At the time of the Constitution’s framing, the common law was understood as something that judges discovered. Judges were not making law, they were finding it. But with the advent of legal realism and other modern movements, this understanding came to be rejected as untrue and unsophisticated. Instead, judges were thought to be engaged in policymaking when they decided whether to overrule old cases or applied law to new facts.

Formalists understand that the distinction between legislating and adjudicating is essential to their enterprise and therefore have not been willing to abandon it. But they often provide only a weak defense, saying things like “judges make the law, but do so as judges, one case at a time, in a small, interstitial way.”

I think this defense misses much of what was going on in the common law. Judges were not simply constrained by having to make small changes. They were also constrained by other features.  The common law was often considered to be the customs of the people, judicial precedents, and the reason of the common law. Two of these features did not require in the main that judges consider values.  Judicial precedents are largely facts (although the meaning and scope of those precedents may be subject to dispute). The customs of the people are also facts (although there may be issues as to recognizing when those customs rises to the level of law).
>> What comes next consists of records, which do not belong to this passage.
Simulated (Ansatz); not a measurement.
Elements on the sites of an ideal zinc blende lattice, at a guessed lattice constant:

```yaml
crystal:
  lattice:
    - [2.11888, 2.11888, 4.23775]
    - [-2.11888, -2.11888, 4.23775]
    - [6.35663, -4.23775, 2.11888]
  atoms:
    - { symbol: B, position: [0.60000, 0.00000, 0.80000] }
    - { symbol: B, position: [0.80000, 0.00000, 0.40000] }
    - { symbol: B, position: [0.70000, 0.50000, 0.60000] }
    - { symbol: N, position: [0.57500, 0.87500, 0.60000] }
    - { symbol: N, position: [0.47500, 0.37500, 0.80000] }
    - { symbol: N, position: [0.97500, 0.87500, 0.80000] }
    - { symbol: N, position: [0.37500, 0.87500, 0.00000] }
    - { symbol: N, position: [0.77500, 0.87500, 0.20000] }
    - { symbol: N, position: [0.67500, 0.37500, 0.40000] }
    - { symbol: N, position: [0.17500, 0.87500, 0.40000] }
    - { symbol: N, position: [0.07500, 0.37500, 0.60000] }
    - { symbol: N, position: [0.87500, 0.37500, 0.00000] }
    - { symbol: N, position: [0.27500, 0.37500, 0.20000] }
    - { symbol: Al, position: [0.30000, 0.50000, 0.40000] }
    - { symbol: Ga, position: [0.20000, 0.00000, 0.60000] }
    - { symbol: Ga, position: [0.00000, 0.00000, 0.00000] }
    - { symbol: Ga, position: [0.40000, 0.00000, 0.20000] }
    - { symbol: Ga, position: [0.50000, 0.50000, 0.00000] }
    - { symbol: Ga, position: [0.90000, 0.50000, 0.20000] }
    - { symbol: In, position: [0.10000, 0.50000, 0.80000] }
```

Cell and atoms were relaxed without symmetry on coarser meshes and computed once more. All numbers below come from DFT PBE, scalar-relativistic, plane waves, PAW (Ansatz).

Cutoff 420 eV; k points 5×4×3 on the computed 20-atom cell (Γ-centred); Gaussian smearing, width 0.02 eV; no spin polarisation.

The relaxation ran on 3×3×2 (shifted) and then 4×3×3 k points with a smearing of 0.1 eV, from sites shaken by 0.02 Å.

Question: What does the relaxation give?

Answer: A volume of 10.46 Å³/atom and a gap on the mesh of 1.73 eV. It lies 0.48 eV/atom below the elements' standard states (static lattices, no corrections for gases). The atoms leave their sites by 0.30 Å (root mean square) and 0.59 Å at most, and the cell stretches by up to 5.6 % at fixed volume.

The reason of the common law – the artificial reason that Coke praised – does require judges to consider values, but requires them to do so in a constrained way. When a custom or precedent did not exist, or when two customs or precedents conflicted, a judge might have to consider values. But they did so based on the values of the existing system. The judges' familiarity with the law would allow them to understand how the existing system functioned and what the values were that the system promoted. They were to decide open questions based on this functioning and those values.  This is not a free choice of values. Instead, it is getting a significant, if sometimes subtle, direction from the existing system.

Of course, these constraints would not have been welcomed by those judges who sought to overturn the existing system. The legal realists and progressives were quick to reject this system, which they often viewed as imposing undue constraints on judicial progress.

But their unease with the system does not mean it was incoherent or unattractive. The idea that judges were finding or discovering the law should not be understood as denying to them any value decisions. But it does mean that these judges were much more limited than judges who could decide what they wanted so long as they did it one case at a time.

Modern legal scholars have been largely hostile to this traditional conception of the common law. But not all of them. A recent article – by originalist Stephen Sachs – argues in favor of finding the law. That’s a welcome development.